From the very beginning of our using environmentally friendly diapers, we encountered resistance from friends and family. Why they felt the need to lay such strong words of critique on us, I am not sure — perhaps they were concerned that we would suffer unnecessarily if we used the environmentally friendly diapers. A few people even told us that they were certain that we would only last a short amount of time with the environmentally diapers before reverting to so-called normal diapers. That always rubbed us the wrong way — these normal diapers have only become the norm for maybe the last thirty years or so. Before that, cloth diapers were more normal.

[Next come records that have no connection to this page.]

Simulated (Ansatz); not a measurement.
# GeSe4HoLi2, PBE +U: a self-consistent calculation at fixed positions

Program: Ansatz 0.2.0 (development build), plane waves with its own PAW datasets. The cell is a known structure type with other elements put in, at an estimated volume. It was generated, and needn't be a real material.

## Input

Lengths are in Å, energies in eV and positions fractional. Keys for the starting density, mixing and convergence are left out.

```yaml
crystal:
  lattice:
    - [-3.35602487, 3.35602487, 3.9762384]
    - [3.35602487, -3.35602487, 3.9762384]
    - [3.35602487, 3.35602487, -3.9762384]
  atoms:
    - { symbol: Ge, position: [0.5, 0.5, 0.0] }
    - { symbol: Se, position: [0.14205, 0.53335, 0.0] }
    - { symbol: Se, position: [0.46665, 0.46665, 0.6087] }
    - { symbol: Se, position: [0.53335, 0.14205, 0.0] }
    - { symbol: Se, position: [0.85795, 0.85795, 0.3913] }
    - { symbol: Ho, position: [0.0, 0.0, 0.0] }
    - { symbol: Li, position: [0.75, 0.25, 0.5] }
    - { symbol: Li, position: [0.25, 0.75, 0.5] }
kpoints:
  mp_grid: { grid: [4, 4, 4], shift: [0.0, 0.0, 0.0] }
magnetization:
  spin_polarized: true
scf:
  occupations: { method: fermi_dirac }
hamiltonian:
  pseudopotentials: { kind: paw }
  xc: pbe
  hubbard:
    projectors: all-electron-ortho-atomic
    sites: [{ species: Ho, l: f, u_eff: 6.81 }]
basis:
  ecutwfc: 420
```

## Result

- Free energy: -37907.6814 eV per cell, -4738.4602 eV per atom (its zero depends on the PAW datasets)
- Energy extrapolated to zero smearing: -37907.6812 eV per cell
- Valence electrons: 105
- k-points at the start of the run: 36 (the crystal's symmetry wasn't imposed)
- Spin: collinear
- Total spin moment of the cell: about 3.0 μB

We realized that we were spending upward of one hundred dollars every single month on diapers that were being flushed down the toilet and decided to give cloth inserts for our gDiapers. We found that the little amount of irritation that Chaim was having from the flushable inserts was entirely eliminated when we started using the cloth inserts. Moreover, the cost of using the cloth inserts was a little higher up front but as soon as we reached a desired number of inserts (about thirty-two) it became considerably cheaper to use them, wash them, and then dry them.
It was soon evident that the same cloth diapers that worked so well for us during the day were not as good at night as Chaim would wake up in the morning in pajamas that were wet, having been soaked from a diaper that just could not put up with a night time worth of wear. Elizabeth looked into the matter and found a few different companies that made overnight cloth diapers. They contained considerably more cloth than the day counterparts.
The most recent find was a more old-fashioned diaper that looks remarkably like a large piece of cloth that must be folded and fashioned in a particular way over the baby’s bottom and then tied together with a special plastic gripping hook set. The whole thing is then covered in a plastic cover that is rather attractive.
At first, the newest diapers (called pre-folds) were the best for Chaim as far as sleeping through the night without having a super wet diaper in the morning however he seems to be now venturing into the territory of a toddler who is increasingly interested in toilet training and has been a lot more sensitive to moisture in his diaper. He has been faithfully waking me up at about two thirty in the morning every morning to get a new diaper and indicates this by tugging on his diaper as I try to rock him back to sleep.
In the long run should we have future children they too will benefit from the same diapers — they will work perfectly well for them as well and will compound the savings we have already established over the life of the diapers. I have noticed that some of the people who were certain we would give up on the diapers are now somewhat impressed that we have stuck with them this long.